Greg Schwarz: We all rely on the farm safety net

June 13, 2011

The weather has been so wild and so unpredictable this year that it’s not just farmers who are complaining about it. Here in the Corn Belt, it’s been cold and damp for so long that it took us forever to get our crop in.

Parts of the Southwest wheat belt are parched, while millions of acres in the vast Mississippi Delta region are underwater.

But being subjected to the unforgiving whims of Mother Nature is a central aspect of being a farmer.

Decades ago, our elected leaders recognized this fact and decided that in order to have a safe and ample food supply, we needed to have farm safety net policies in place to ensure that unpredictable weather doesn’t knock America’s farmers out of business and leave the country short on food.
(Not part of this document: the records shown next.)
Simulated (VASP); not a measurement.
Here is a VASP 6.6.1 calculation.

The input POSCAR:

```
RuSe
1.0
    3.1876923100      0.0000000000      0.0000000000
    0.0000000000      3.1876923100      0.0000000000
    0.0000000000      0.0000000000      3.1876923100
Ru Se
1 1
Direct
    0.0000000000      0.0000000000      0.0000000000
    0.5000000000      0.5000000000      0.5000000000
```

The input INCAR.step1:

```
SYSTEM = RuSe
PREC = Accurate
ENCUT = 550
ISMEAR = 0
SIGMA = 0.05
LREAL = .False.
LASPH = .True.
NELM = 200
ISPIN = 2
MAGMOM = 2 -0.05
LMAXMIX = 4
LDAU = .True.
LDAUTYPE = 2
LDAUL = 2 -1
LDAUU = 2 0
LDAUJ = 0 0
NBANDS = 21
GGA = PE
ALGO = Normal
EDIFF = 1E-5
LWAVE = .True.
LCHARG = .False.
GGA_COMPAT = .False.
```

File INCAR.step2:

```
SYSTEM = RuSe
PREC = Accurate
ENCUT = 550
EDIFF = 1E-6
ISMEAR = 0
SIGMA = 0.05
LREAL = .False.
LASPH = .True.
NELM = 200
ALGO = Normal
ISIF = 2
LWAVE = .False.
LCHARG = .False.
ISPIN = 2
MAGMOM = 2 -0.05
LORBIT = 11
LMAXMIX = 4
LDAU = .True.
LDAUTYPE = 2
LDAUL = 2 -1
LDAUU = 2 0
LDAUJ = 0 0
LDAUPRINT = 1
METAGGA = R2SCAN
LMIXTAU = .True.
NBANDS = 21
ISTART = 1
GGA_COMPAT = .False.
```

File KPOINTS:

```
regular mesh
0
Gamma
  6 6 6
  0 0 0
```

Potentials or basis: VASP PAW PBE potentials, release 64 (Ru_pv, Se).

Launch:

It’s the future of a key aspect of the farm safety net — crop insurance — and whether or not it will be viable after the upcoming federal budget cuts, that keeps me awake at night. As a business owner, I understand the importance of balancing a budget, and I hope Congress does, too.

But if Congress eviscerates crop insurance or other farm policies that are but a dot on the federal budget but are so important to our unique sector of the economy (“Farming: Of equity and evolution,” June 2), then all Americans and a rapidly expanding global population would feel the pinch.

Crop insurance is an example of a federal program that provides a tremendous amount of benefit per dollar of federal investment.

For example, in 2010, for a relatively small federal outlay combined with private monies from the farmers who purchased the policies, the government was able to leverage a $4 billion investment into an astounding $80 billion in liability coverage for America’s food, feed and clothing crops.

That’s a $20 return on every dollar invested.

This amplification is possible because crop insurance combines the best of government and private sector to help protect farmers from adversity — promoting a safe, affordable, ample food supply for our citizens and for the world.

The government helps farmers underwrite a portion of their premiums to make crop insurance more affordable, and the private sector provides the policies and coverage that kick in when needed.

So if disaster strikes — whether in the form of floods or free-falling grain markets — crop insurance means that farmers aren’t thrown to the wolves and that they live to provide food, fiber and energy for this country yet another day.

This security helps farmers farm better and is a fundamental reason why America has the most dynamic agricultural sector in the world. The modern crop insurance model is a great example of the ability of the public and private sectors to partner, harmonizing their efforts and increasing their benefits.

And crop insurance is very popular among farmers nationally. In fact, more than 1.1 million policies covering 256 million acres across the country were written in 2010 to deal with risks.

And when you consider that the agricultural sector produces the food that we eat, the ethanol that we use as fuel for transportation and is a significant economic engine in the United States, it seems that it might be worth protecting.

Now I understand that when Congress starts trimming the budget, everyone is going to argue that their specific program deserves protection. While I can’t speak for other aspects of federal spending, I can attest to the fact that crop insurance and other aspects of farm policy work for me.

Without a doubt, they are the policies that keep family farms like mine in business and our nation food secure.

It is important to note that nearly $12.45 billion total has already been cut from crop insurance in the last several years. That’s sobering news for a farmer like me, because I know how much I need crop insurance to protect myself from disaster and how important it is for farmers to have crop insurance to secure a loan.

Agriculture is one of the only industries to have already made big sacrifices to help trim budgets. And, there isn’t much left to cut — farm policies account for less than one-quarter of one percent of federal spending.

Further reductions will only weaken our country’s food supplies and punish our state’s workforce — one-fourth of which depends on agriculture for jobs.

The United States needs to be put back on firm financial footing. But sacrificing food security and one of the economy’s lone bright spots is not the best path to get there. We’ll all sleep better knowing there will be food on the table tomorrow.

About the author: Greg Schwarz is the president of the Minnesota Corn Growers Association and a third-generation Minnesota farmer who raises corn, soybeans and turkeys in Le Sueur County.

This article first appeared in the Minneapolis Star Tribune on June 13, 2011.